6. Finding Efficient Compressions; Huffman and Hu-Tucker
We now address the question: how do we find a code that uses the frequency information about k length patterns efficiently to shorten our message?
We have, for each of our blocks say, block q, a number of occurrences, f(q) and we want to assign a code word c(q). Let l(q) be the length of that word. The new want to minimize the sum over all q of the product c(q)*l(q).
The way to do this is remarkably simple. It is based upon the following two statements.
1. We should, for efficiency, always give the least frequently occurring blocks the longest code words that we have.
2. There are, in any efficient code, at least two longest code words.
To see how these two statements provide us with an algorithm for producing a code from our frequency information, and to see where they come from, we first note how a code can be represented by a tree.
We will associate a binary tree to a code, by assigning a set of code words to each node (or vertex) of the tree.
I look at our trees upside down. So the top node is the "root" of the tree, and to it we associate the entire set of blocks which occur at all in our message.
We give each vertex either 0 or two children. The children will correspond to the blocks that are assigned 0 and 1 at that node. (We might as well put the 0's on the left). We label our vertices with the label of its parent plus an additional bit of 0 if it is the left child or 1 if it is the right child of the parent.
Thus, the left child of the root corresponds to the set of the blocks that have 0 as their first bit, and the right child corresponds to those having 1 as first bit, and so on down the tree. The left child has label 0, the right child label 1.
The four vertices at the second level correspond to the sets of blocks that, in order, have first two bits given by 00, 01, 10, and 11 and we can label the vertices as such.
While we are at it, we might as well assign to each vertex the number of occurrences of the blocks that get code words that begin with its bits.

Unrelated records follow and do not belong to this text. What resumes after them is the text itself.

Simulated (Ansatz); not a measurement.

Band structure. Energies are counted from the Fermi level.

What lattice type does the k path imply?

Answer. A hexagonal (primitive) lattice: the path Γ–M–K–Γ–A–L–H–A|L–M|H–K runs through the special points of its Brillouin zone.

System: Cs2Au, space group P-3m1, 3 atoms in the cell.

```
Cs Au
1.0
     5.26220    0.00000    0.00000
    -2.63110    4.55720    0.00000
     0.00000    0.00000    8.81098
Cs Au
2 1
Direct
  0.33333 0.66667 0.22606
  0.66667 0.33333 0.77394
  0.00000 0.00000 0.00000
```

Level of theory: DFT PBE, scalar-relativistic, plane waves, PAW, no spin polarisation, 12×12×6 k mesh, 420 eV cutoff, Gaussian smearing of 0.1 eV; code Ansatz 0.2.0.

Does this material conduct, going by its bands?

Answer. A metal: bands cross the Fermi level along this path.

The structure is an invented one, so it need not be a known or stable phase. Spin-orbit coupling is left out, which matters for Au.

As we go down the tree, the blocks associated with each vertex become fewer and fewer, and eventually there is a single block associated with the word. We make that vertex a leaf of our code tree, so that it has no children.
If we assign a code word to an interior vertex of our tree, and there is some other code word that begins with it, we may have some trouble decoding our code. If we have all our code words leaves of the tree, then we can immediately recognize when a codeword ends, so that we can unambiguously decode any message. (This is so because no leaf is a prefix of any other leaf.)
So we only use code words that are leaves of our tree,
Now let us look at the longest code words. They will correspond to leaves at the bottom of our tree. Each has a parent, and each parent has two children, so that each word at the bottom of the tree has a partner there as well, which was our second statement.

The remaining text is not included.